Verse 12: Al cjalà ator e (he looked about and), viodint che no ’nd jere anime aventi (seeing that there was not a soul there), al copà l’egjizian e lu taponà sot dal savalon (he killed the Egyptian and buried him under the sand).

Verse 13: Tal indoman (the next day) al tornà a saltâ fûr juste cuant che doi ebreus si pacavin fra di lôr (he went back out just as two Hebrews were fighting one another). You again encounter the verb used in the sense of to beat, to strike; the text continues: parcè mo i dâstu al to compagn? (why ever are you beating your fellow?) i domandà a di chel (he asked the one) che al veve implantade la barufe (who had started the row).

Verse 14: Chel i rispuindè: he (that one) responded; chel refers to the Hebrew who had started the row, who then says to Moses: cun ce dirit ti permetistu (what gives you the right [with what right do you permit yourself]) di comandânus (to order us about) e di fâ sentence? (and to judge us?). Âstu voe di copâmi ancje me come che tu âs fat fûr l’egjizian?: will you (do you want to) kill me too, as you killed the Egyptian? Dissal Mosè dut scaturît dentri di sè: taken aback, Moses thought to himself (Moses said within himself all disconcerted). You find the third-person plural of the presint indicatîf of the verb savê (to know) in the words thought by Moses: sigûr che aromai la robe le san ducj (the matter is now surely known by all).

Verse 15: Il faraon al sintì a fevelâ di cheste cuistion (Pharaoh heard word [heard speak] of this matter) e al cirive di fâ fûr Mosè (and sought [was seeking] to kill Moses). Mosè alore al fuì lontan dal faraon (so Moses fled far from Pharaoh); al lè te regjon di Madian e si sentà daprûf di un poç (he went to the region of Midian and sat down by a well).

Versets 16-22

Vocabulary: aventi (there), il predi (priest), siet (seven), la fie (daughter), urî (to draw {water}), jemplâ (to fill), il laip (trough), imbeverâ (to water, to give water to; of animals), la robe minude (small livestock, flocks, sheep), il pari (father), rivâ (to arrive, to come), un pôcs di (some, a number of), il pastôr (shepherd), parâ vie (to drive away), jevâ sù (to arise), (to give), la man (hand), il besteam minût (small livestock, flocks, sheep), tornâ indaûr (to go back), domandâ (to ask), cemût mai che (how is it that, why ever is it that), vûe (today), adore (early), rispuindi (to respond), un egjizian (Egyptian), gjavâ fûr di (to deliver/rescue from), la sgrife (claw), la minuçarìe (flocks, sheep), lassâ dibessôl (to leave on one’s own), invidâ (to invite), cjoli une bocjade (to have something to eat), acetâ (to accept, to consent), sistemâsi (to settle), dongje di (alongside), un om (man), parturî (to bear), il frut (boy, male child), meti non (to name), il forest (foreigner, outsider), la tiere foreste (foreign land).

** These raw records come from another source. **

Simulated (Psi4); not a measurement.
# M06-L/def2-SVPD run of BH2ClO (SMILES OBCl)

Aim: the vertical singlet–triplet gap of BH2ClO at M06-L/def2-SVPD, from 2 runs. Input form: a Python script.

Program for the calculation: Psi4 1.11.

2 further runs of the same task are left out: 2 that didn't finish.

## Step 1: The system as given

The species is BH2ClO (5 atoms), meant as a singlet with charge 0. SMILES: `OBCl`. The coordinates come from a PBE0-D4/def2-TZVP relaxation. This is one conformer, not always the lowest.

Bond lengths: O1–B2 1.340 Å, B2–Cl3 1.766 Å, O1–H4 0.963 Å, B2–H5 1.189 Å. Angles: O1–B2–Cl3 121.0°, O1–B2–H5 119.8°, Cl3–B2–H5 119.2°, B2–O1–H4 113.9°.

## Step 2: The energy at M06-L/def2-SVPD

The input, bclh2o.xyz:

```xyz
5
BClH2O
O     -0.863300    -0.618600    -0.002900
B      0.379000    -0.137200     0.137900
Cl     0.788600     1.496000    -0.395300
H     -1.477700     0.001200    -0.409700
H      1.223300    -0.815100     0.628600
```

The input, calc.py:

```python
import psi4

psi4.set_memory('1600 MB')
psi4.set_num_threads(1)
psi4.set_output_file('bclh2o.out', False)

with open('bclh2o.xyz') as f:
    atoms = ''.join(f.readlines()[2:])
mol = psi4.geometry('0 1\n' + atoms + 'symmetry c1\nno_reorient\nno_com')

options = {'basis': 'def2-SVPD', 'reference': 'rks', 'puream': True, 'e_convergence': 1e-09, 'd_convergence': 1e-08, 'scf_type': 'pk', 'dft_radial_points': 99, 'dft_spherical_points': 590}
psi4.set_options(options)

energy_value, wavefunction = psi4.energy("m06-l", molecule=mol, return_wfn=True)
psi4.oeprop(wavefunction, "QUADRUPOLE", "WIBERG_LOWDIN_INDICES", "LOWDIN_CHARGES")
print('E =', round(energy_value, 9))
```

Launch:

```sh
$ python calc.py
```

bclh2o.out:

Verse 16: Aventi al jere un predi di Madian (there was a priest of Midian there), che al veve siet fiis (who had seven daughters). In the following, the feminine plural chês refers to the daughters of the priest: chês a vignirin a urî (they came to draw) e a jemplâ i laips (and to fill the troughs) par imbeverâ la robe minude di lôr pari (as to water the flocks of their father).

Verse 17: A rivarin ancje un pôcs* di pastôrs (some shepherds arrived; a number of shepherds came) e lis+ pararin vie (and drove them off; and drove them away). *Pôcs is pronounced pôs. +Lis: feminine plural; it is the daughters who were driven away by the shepherds. Moses comes to the defence of the daughters: Mosè al jevà sù (Moses arose) par dâur une man (to assist them [to lend (give) them a hand]) e al imbeverà il besteam minût (and he watered the flock).

Verse 18: Cuant che a tornarin indaûr (when they went back), lôr pari, Reuel, ur domandà (their father Reuel asked them): cemût mai che (how ever is it that) vuê (today) o tornais cussì adore? (you come back so early?).

Verse 19: The plural sgrifis (claws) can be taken figuratively here as clutches. I rispuinderin: un egjizian nus à gjavadis fûr des sgrifis dai pastôrs (they responded to him: an Egyptian rescued us from the clutches of the shepherds); al à ancje urît par nô (he also drew for us) e nus à imbeverade dute la minuçarìe (and watered the entire flock for us; and watered all the sheep for us).

Verse 20: Là esal cumò?, ur domandà a lis fiis (where is he now?, he asked his daughters), parcè po vêso lassât chest om dibessôl? (why ever did you leave this man on his own?). Invidaitlu a cjoli une bocjade: invite him to have something to eat.

Verse 21: Mosè al acetà di sistemâsi dongje di chest om (Moses consented to settle alongside this man), che i dè ancje sô fie Zipore (who also gave him his daughter Zipporah {for wife}).

Verse 22: Chê e parturì un frut (she bore a son [boy]) che lui i metè non Gherson (whom he named Gershom [unto whom he put {the} name Gershom]), parcè che, dissal (for, {as} he said): jo o soi un forest in tiere foreste (I am a foreigner in a foreign land).

Versets 23-25

Vocabulary: intant (in the meantime), passâ (to pass, to elapse), une vore di (a great deal of), il timp (time), il re (king), l’Egjit (Egypt), murî (to die), un israelit (Israelite), gemi (to groan; also zemi), la sclavitût (slavery, enslavement, bondage), berlâ (to yell, to cry out), clamâ (to call), il jutori (help), il berli (outcry, yell), dal font di (by reason of, on account of, owing to), lâ sù infint a Diu (to go up to God), sintî (to hear), il gemit (groan), visâsi di (to remember), il pat (covenant, pact), viodi (to see), capî (to understand).

Verse 23: Intant al passà une vore di timp (meanwhile a great deal of time went by), e ancje il re dal Egjit al murì (and the king of Egypt died also). I israelits a gemevin (the Israelites were groaning) pe sclavitût che a vevin (on account of the bondage to which they had been subjected [for the bondage that they were having]) e berlant (and in crying out) a clamavin jutori (they called [were calling] for help) e i lôr berlis (and their outcries), dal font de lôr sclavitût (by reason of their bondage), a lerin sù infint a Diu (went all the way up to God).

Verse 24: Diu al sintì i lôr gemits (God heard their groans); si visà dal pat che al veve fat (he remembered the covenant that he had made) cun Abram, cun Isac e cun Jacop (with Abraham, Isaac and Jacob).

Verse 25: Diu al viodè i israelits (God saw the Israelites) e Diu al capì (and God understood).